Seventy-five years ago, the US dropped a 5-ton atomic bomb on the city, instantly killing 80,000 people. Hundreds of thousands more would die later on as a result of the exposure to radiation. This was the first time a nuclear weapon had ever been used in war and was closely followed by the dropping of another atomic bomb on Nagasaki, which killed a further 40,000. Decades on from ‘Little Boy’, people still suffer from chronic illnesses as a result of the extreme amount of radiation they were exposed to.
The destruction unleashed in a single day was unlike anything the world had ever seen, even after the many horrors of the Second World War. This single bomb killed three times more than had died throughout the Blitz.
The US started to develop nuclear weapons in 1940, on the basis that Germany were doing the same. Of course, by the time the nuclear bomb was actually used, Germany had surrendered and the war in Europe was effectively over.
Whether these bombings were necessary to end the war is therefore a hotly debated subject; though Japan surrendered after Nagasaki was bombed, they were already losing the war, and could not have carried on much longer without their allies in Europe. Truman chose to use nuclear weapons to force this Japanese surrender; the alternative was a Soviet invasion of the east-Asian nation. This would empower Stalin, and spread communism to another country in Asia.
The bombings of Hiroshima and Nagasaki marked the beginning of a new era: the Cold War. Up against a Soviet Army that now controlled a large part of Europe, the Allied powers knew that Stalin would not remain friendly for long. Truman needed to prove the US to be a formidable enemy and did so by demonstrating her huge military power against the civilian populations of Hiroshima and Nagasaki.
What followed was decades of coups, proxy wars and anti-communism that led to the destruction of governments the world over; from Cuba to Iran, Nicaragua to Burkina Faso. Nations all over the world either began to develop their own nuclear weapons, or housed American or Russian ones. The USSR and the USA both controlled massive nuclear arsenals – any direct armed conflict between the two would surely end in mutually assured destruction.
Even decades after the fall of the Soviet Union and the end of any possibility of armed conflict between any two major world powers, dozens of countries cling on to their nuclear arsenals.
The UK alone spends billions of pounds on Trident, despite not facing any realistic threat from any foreign powers. Even so, it is almost taboo to suggest disarmament – Jeremy Corbyn was branded a ‘danger to Britain’ for his opposition to Trident in 2017. The imperialist belief that China, Russia or even Iran pose a serious threat to British nationals is encouraged by the ruling class to justify the maintenance of our 120 nuclear warheads. This is even more the case in the US and Russia, who control over 90% of the world’s nuclear weapons.
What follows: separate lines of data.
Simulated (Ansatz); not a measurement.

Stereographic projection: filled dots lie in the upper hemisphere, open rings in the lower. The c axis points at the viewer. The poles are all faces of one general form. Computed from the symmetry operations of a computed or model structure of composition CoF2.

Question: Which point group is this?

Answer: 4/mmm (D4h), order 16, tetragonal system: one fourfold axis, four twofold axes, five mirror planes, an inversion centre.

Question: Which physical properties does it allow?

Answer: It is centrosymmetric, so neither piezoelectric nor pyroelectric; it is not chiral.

Since 1945, the world has seen endless war, killing and displacing millions upon millions of people. War is both a political and a money-making tool, used to keep the ruling class at the top. We are told that war is a necessary evil; that when Western forces invade the Global South, they are going to liberate, to civilise and to bring democracy.
But it is the working classes that suffer overwhelmingly, whether they are the ones going to war, or the ones being bombed. Western imperialism has changed in the last 75 years, but it has not gone anywhere. Where we once had colonies and mandates, we now watch as US corporations back military coups in Latin America, and Western militaries tear apart the Middle East.
We must see through the lies: war is never a necessary evil, and neither are nuclear weapons. On the 75th anniversary of the devastation brought by the nuclear bomb, we must commemorate the many victims, and fight hard to eliminate the prospect of these weapons of mass destruction ever being used again.